No RQs for Wednesday. However, I wanted to reiterate the proof that I gave at the end of class today (addressing the RQ due for today’s class) and give you something to think about for when we get together again on Wednesday.

First, let’s prove:

Proposition: Let \(R\) be a commutative ring, \(a\in R\) a unit, and \(b\in R\) a zero divisor. Then \(ab\) is a zero divisor.
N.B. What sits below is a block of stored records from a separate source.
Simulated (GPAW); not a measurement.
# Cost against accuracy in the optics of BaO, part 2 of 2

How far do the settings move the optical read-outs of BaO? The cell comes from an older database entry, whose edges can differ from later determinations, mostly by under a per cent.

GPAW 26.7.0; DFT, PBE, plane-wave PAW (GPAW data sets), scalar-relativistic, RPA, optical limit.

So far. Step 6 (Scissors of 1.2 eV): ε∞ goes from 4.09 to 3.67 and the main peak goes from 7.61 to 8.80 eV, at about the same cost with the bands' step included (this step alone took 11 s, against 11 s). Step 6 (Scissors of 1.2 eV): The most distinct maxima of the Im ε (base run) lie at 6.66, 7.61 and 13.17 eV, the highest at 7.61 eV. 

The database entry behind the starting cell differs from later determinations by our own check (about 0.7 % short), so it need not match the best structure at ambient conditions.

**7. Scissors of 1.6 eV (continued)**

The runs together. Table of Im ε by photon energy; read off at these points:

Proof. Since \(a\) is a unit, it is not a zero divisor. Thus, \(ab\neq 0\), since \(b\) being a zero divisor means that \(b\neq 0\) and the only solution to \(ax=0\) is \(x=0\) since \(a\) is a unit. Since \(b\) is a zero divisor, there is a \(c\neq 0\) in R such that \(bc=0\). Now consider \((ab)c\). This is the product of two nonzero elements of \(R\). Using associativity, we see that \((ab)c=a(bc)\). Since \(bc=0\), we thus have \((ab)c=a(bc)=a\cdot 0=0\). Thus, \(ab\) is a zero divisor with complementary zero divisor \(c\). ∎

Notice that our proof just barely used that \(a\) is a unit. In fact, all we needed was that \(a\) is not a zero divisor. Thus, we could revise the statement to be:

Proposition: Let \(R\) be a commutative ring, \(a\) a nonzero element of \(R\) that is not a zero divisor, and \(b\in R\) a zero divisor. Then \(ab\) is a zero divisor.

So here’s your question to think about for Wednesday: Suppose that \(R\) is a commutative ring and \(a,b\in R\) are units. Is \(ab\) always a unit? If so, what’s it’s multiplicative inverse? If not, find a commutative ring \(R\) and units \(a,b\in R\) such that \(ab\) is not a unit.